It was a version of the local folk tale explaining how the great 26-arch bridge first came to be built in the 13th century. Lacking money to do it themselves, the townspeople opted for that medieval forerunner of the public-private partnership: a deal with the Devil. The arch-fiend (in every sense) agreed to build it overnight, and for a very reasonable cost: possession of the first soul to cross it.

Thus, the bridge appeared one morning, with the Devil waiting at the far end. But of course, no townsperson wanted to be the one who paid the toll.

Instead, the canny mayor who had negotiated the deal, “Monsieur Alfred Byrne”, arrived with a bucket of water in one hand and a cat in the other. Applying the former to the latter, suddenly, he impelled the cat (and his soul) to cross the bridge at speed, leaving the devil to curse the locals in what Joyce suggests was a “strong Dublin accent”.

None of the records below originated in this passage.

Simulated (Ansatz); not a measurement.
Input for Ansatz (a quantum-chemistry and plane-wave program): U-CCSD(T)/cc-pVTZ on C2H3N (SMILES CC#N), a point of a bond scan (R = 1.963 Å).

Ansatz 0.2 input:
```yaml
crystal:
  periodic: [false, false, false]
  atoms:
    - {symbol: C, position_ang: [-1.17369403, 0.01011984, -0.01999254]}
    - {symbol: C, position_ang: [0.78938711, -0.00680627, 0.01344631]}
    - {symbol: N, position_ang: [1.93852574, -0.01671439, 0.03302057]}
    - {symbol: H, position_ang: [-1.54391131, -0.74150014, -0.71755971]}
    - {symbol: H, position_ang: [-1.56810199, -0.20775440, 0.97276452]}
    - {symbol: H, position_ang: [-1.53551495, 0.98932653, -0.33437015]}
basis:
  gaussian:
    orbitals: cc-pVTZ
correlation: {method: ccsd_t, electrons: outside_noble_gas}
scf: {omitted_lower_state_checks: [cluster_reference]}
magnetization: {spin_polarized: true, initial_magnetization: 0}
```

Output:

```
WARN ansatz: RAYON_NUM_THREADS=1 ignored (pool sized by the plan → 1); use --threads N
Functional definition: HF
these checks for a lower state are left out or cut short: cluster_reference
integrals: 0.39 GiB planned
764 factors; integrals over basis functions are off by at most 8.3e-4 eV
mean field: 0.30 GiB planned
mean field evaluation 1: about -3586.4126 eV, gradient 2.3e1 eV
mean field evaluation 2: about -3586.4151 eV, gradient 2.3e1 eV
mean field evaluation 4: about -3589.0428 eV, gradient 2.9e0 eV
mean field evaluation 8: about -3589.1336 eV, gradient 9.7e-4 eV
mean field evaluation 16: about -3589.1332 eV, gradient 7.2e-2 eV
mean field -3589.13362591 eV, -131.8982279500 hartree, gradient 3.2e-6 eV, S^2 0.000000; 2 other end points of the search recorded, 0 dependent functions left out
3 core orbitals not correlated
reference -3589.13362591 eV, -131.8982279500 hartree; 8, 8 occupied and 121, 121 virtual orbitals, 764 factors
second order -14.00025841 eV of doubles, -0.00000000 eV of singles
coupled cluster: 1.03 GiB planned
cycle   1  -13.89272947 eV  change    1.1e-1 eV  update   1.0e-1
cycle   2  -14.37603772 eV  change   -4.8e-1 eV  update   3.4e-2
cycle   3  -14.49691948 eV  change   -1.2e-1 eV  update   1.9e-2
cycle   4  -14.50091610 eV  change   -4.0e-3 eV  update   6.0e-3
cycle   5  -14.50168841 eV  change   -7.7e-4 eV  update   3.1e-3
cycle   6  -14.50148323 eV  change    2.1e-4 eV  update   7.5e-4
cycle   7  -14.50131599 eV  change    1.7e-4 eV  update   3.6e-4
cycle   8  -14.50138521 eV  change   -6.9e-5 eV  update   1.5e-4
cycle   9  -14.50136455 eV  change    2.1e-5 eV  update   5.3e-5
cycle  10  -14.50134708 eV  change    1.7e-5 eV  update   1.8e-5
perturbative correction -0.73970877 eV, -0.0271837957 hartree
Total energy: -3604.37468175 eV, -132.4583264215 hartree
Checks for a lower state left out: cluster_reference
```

Whoever really built it, the bridge was important enough to be fought over repeatedly during the 100 Years War that soon followed. In the Battle of Beaugency (1429), the Maid of Orléans herself liberated it from the English. And that event explains another of its appearances in fiction, via Mark Twain’s strange 1896 novel, Personal Recollections of Joan of Arc, by the Sieur Louis de Conte.

The book is all but forgotten today, for good reason. It’s a serious novel, nothing like Twain’s usual style. And having spent many years researching the subject, he thought it his best work. But not many modern readers agree. His earnest historical account of how St Joan saved the bridge is now less popular than Joyce’s account of how the Devil built it.

In later years, Stephen would marvel at how “Nonno” (as Joyce Snr signed the letter) took time out from his ever-more-complex novels to write stories for him, in language a four-year-old could understand. Stephen’s mother had equally marvelled, once, at the patience with which the writer used to answer the endless “grave little questions” his grandson always asked when they met.

I gained an unexpected insight into their relationship at the Museum of Literature Ireland on Monday when, after reading the book to the tiny pupils of St Brigid's School, from the nearby Coombe, we invited questions from the audience. The number and range of points raised were bewildering. Finnegans Wake was one of the few topics not to feature.

I did, however, get to tell them my story of the phone call from Stephen. It was in 2003, when the former four-year-old was nearer 74, although still asking little questions in a grave voice, in this case: "Am I speaking to Frank McNally?" Then he said: "My name is Stephen Joyce, grandson of James Joyce".

Those were among the most stress-inducing words in English then, especially if you were a publisher. But just as I was wondering what breach of copyright I had committed, he said he was calling only to say that he had read and enjoyed a joke I had recently written about his grandfather, and he thought Joyce himself would have enjoyed it too.

He could speak with some authority on the latter point, he added, because he still conversed with the old man regularly, when visiting his grave in Zurich.